Let me ask you right quick whether you see anything today that suggests that any lessons have been learned, or are they as headstrong as they were prior to the collapse?
Taleb: We are worse. Let me explain what I saw before the crisis. There’s fragility, robustness, antifragility. The system with a lot of fragility visibly collapses. That brings fragility.
Moral hazard brings fragility. Asymmetry, someone makes the upside, transferring downside to other, brings fragility. We had that before the crisis, of course, and we have the huge amount of debt mounting in the system, and the problem hasn’t been cured. We’re just transferring private debt into public debt, which is intolerable.
So we are not better off than we were before. We have risks we didn’t have before, and we have, of course, some things have improved a little bit, and we wasted now five years, okay, five years after this crisis patching up and arguing and bickering.
Nobody is – they should sit down and realize that they’re not – people argue about a fiscal cliff, they’re not like two teams trying to score points. They should represent us.

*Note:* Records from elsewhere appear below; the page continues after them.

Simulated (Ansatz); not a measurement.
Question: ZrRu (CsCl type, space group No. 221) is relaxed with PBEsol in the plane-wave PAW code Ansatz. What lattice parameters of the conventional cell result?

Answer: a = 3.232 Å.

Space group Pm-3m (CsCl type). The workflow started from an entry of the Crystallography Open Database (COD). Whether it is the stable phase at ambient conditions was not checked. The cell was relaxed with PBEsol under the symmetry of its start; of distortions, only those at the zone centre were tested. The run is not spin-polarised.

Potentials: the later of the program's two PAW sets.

Tavis: Let me come back now, as I said a moment ago, to how this notion of antifragility applies to our everyday lives. You argue in the book that if I spend my life working for one employer in this economy, in this world, I am fragile, but if I find myself into entrepreneurship and I have options and I can maneuver, then I’m antifragile. Tell me more.
Taleb: Exactly. I compare two brothers – one is in London, one is a taxi driver and he has a volatile income, and his brother has, on average, the same income and works in the personnel department of the company.
The same age, in their fifties. The taxi driver has fluctuation, but every day, every bad day he learns something from it that makes him adjust, okay, to for example if he doesn’t have rise in some sector, it forces him to adapt.
So he really is on top of his risk. He sees his risk, he has variations of his income, but nothing can be very severe, because it’s not going to be possible for him to go completely without any ride so long as people take taxis.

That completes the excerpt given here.